Commonwealth v. Reed

Decision Date19 December 2014
Docket NumberNo. 1956 WDA 2013,1956 WDA 2013
Citation2014 PA Super 280,107 A.3d 137
CourtPennsylvania Superior Court
PartiesCOMMONWEALTH of Pennsylvania, Appellee v. Michael REED, Appellant.

Michael Reed, appellant, pro se.

Keaton Carr, Assistant District Attorney, Pittsburgh, for Commonwealth, appellee.

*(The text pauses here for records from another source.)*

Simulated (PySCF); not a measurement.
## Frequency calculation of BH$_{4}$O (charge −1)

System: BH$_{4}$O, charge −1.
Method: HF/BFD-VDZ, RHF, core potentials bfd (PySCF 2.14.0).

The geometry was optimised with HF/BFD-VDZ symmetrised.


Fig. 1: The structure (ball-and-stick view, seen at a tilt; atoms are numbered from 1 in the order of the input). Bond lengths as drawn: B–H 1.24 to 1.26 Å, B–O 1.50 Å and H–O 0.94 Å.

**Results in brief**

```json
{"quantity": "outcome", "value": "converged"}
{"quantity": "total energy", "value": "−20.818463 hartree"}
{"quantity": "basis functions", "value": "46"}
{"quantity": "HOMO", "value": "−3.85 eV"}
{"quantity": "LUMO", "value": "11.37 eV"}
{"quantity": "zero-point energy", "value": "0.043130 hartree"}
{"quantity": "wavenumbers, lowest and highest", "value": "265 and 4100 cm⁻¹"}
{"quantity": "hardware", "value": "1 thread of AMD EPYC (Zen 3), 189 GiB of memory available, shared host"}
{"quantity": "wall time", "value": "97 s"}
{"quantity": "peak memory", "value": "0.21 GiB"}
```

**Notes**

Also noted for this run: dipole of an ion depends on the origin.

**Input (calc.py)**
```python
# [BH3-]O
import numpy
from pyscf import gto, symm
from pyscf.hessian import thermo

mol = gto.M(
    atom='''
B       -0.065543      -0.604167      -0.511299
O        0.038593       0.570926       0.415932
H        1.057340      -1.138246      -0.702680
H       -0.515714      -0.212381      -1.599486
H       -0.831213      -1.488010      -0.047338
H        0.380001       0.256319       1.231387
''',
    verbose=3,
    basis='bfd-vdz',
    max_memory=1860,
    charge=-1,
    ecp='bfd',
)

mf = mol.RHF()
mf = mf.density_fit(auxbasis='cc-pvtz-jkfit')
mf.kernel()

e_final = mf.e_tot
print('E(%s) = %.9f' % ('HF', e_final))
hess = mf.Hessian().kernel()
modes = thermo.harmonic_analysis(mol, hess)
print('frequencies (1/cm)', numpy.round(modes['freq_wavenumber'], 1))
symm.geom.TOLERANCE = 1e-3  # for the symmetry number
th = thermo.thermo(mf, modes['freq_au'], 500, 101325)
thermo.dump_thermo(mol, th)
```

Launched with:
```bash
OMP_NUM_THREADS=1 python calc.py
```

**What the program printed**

BEFORE: GANTMAN, P.J., BENDER, P.J.E., and PLATT, J.*

Opinion

OPINION BY PLATT, J.:

Appellant, Michael Reed, appeals from the dismissal of his fourth petition for relief pursuant to the Post Conviction Relief Act (PCRA), 42 Pa.C.S.A. §§ 9541 –9546. Counsel has filed a petition to withdraw from further representation pursuant to Commonwealth v. Turner, 518 Pa. 491, 544 A.2d 927 (1988) and Commonwealth v. Finley, 379 Pa.Super. 390, 550 A.2d 213 (1988) (en banc ). The chief question for our review is whether the United States Supreme Court's decision in Miller v. Alabama, ––– U.S. ––––, 132 S.Ct. 2455, 183 L.Ed.2d 407 (2012) applies retroactively to Appellant.1 Neither the United States Supreme Court nor our Supreme Court has held that Miller applies retroactively. Accordingly, we conclude that Appellant's PCRA petition is untimely, with no statutory exception to the time-bar proven. Counsel has substantially complied with the procedures to request withdrawal. Therefore, we grant counsel's petition to withdraw and affirm the dismissal of Appellant's PCRA petition.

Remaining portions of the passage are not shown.